I bought this book thinking it would be an interesting adventure tale. It is that but so much more. The writing is poetic and heart warming. An absolutely wonderful little book!!

Best Bike Book Ever

If you enjoy reading about cycling and living this is a great book. I've read every touring and cycling book you can imagine, but this is the best! It really gives you a new perspective on how we ride today when you look at what these two boys had to endure at the turn of the century when roads did not exists as we know today. A truly well written adventure, great venacular dialogue, credible and yet an incredible story.

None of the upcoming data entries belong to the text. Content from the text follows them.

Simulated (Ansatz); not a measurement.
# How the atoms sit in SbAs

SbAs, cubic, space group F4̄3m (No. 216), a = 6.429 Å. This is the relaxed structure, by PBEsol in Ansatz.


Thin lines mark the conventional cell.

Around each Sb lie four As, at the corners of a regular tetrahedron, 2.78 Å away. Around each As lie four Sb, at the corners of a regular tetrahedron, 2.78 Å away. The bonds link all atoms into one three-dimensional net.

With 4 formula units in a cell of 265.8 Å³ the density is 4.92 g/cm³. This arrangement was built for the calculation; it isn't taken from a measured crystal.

Bicycle touring the way it used to be.

I first bought the book because of its Vashon Island connection, being a lifelong islander myself. But I quickly decided it's one of the best bicycle touring stories in my library -- the boys come alive in the writing, no dreary list of statistics and mileposts, just two boys becoming men on their ride north to Seattle. Puts a whole new perspective on that ride for anyone who has cycled the Pacific Coast route in modern times.

A book not to be missed.

This book is an amazingly well-written story of the adventures of two young men bicycling from Santa Rosa, California to the Alaska-Yukon-Pacific Exposition in Seattle in 1909. You are drawn into the narrative until, before you know it, you find yourself riding along with them on their trip, tasting the dust, feeling their occasional pain, and even enjoying a piece of pie with them... and then you realize that, like an Ansel Adams photograph, you have been drawn into an illusion of a reality long past. And, smiling, you dive back into the book and continue pedaling.